Yesterday morning, my wife asked me: “Have you seen the illustration for Michael Chabon’s new essay?” She thrust the latest issue of The New Yorker in my direction, and when I looked down, I saw a drawing by Greg Clarke of a little boy reading what was unmistakably a copy of Astounding Science Fiction. The kid is evidently meant to be Chabon himself, and his article, “The Recipe for Life,” is about nothing less than how his inner life was shaped by his father’s memories of an earlier era. Chabon writes:

He talked about comic books, radio dramas, Astounding magazine, and the stories they’d all told: of rocket-powered heroes, bug-eyed monsters, mad scientists bent on ruling the world. He described to me how he had saved box tops from cold cereals like Post Toasties, and redeemed them by mail for Junior G-Man badges or cardboard Flying Fortresses that carried payloads of black marbles. He told me about playing games like potsy, stickball, handball, and ringolevio, and, for the first time but by no means the last, about an enchanted pastry called a charlotte russe, a rosette of whipped cream on a disk of sponge cake served in a scalloped paper cup, topped with a Maraschino cherry. He described having spent weeks in the cellar of his Flatbush apartment building as a young teen-ager, with some mail-order chemicals, five pounds of kosher salt, and a lantern battery, trying to re-create “the original recipe for life on earth,” as detailed in the pages of Astounding.

The younger Chabon listened to his father intently, and all the while, he was “riding the solitary rails of my imagination into our mutual story, into the future we envisioned and the history we actually accumulated; into the vanished world that he once inhabited.”

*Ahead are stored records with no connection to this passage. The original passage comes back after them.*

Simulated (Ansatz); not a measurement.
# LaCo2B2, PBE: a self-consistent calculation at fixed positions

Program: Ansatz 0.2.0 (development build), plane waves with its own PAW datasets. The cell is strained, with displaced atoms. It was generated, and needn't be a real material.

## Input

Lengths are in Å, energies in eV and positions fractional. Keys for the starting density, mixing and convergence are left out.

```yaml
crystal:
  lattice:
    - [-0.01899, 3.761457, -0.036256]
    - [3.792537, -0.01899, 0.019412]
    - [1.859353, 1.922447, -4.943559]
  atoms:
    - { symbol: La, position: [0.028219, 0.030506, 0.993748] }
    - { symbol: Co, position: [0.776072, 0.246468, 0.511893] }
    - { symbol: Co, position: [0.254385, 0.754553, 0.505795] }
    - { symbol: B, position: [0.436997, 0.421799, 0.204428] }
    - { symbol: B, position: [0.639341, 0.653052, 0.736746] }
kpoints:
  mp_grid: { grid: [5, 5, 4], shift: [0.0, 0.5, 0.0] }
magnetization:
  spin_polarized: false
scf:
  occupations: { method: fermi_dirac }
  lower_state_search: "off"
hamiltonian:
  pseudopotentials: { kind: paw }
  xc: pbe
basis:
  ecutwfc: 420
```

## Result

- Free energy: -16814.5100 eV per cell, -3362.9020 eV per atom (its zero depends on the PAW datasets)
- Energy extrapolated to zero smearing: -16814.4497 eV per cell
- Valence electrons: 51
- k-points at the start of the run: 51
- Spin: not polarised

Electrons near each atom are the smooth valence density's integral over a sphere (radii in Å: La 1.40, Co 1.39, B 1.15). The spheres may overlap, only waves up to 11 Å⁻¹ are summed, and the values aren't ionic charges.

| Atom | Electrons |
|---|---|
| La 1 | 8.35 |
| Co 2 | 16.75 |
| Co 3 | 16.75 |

Chabon’s father seems to have been born around 1938, or right around the time that John W. Campbell took over Astounding, positioning him to barely catch the tail end of the golden age. He would have been about twelve when the article “Dianetics: The Evolution of a Science” appeared in the May 1950 issue, which means that he snuck in right under the wire. (As the fan Peter Graham once said: “The golden age of science fiction is twelve.”) In fact, when you account for a gap in age of about eighteen years, the fragments of his childhood that we glimpse here are intriguingly reminiscent of Isaac Asimov. Both were bright Jewish boys growing up in Brooklyn—otherwise known as the center of the universe—and they shared the same vocabulary of nostalgia. Robert Chabon reminisced about stickball and the charlotte russe; Asimov lamented the disappearance of the egg cream and wrote in his memoirs:

We used to play “punchball,” for instance. This was a variant of baseball, played without a lot and without a bat. All you needed was a street (we called it a “gutter”) and a rubber ball. You hit the ball with your clenched fist and from then on it was pretty much like baseball.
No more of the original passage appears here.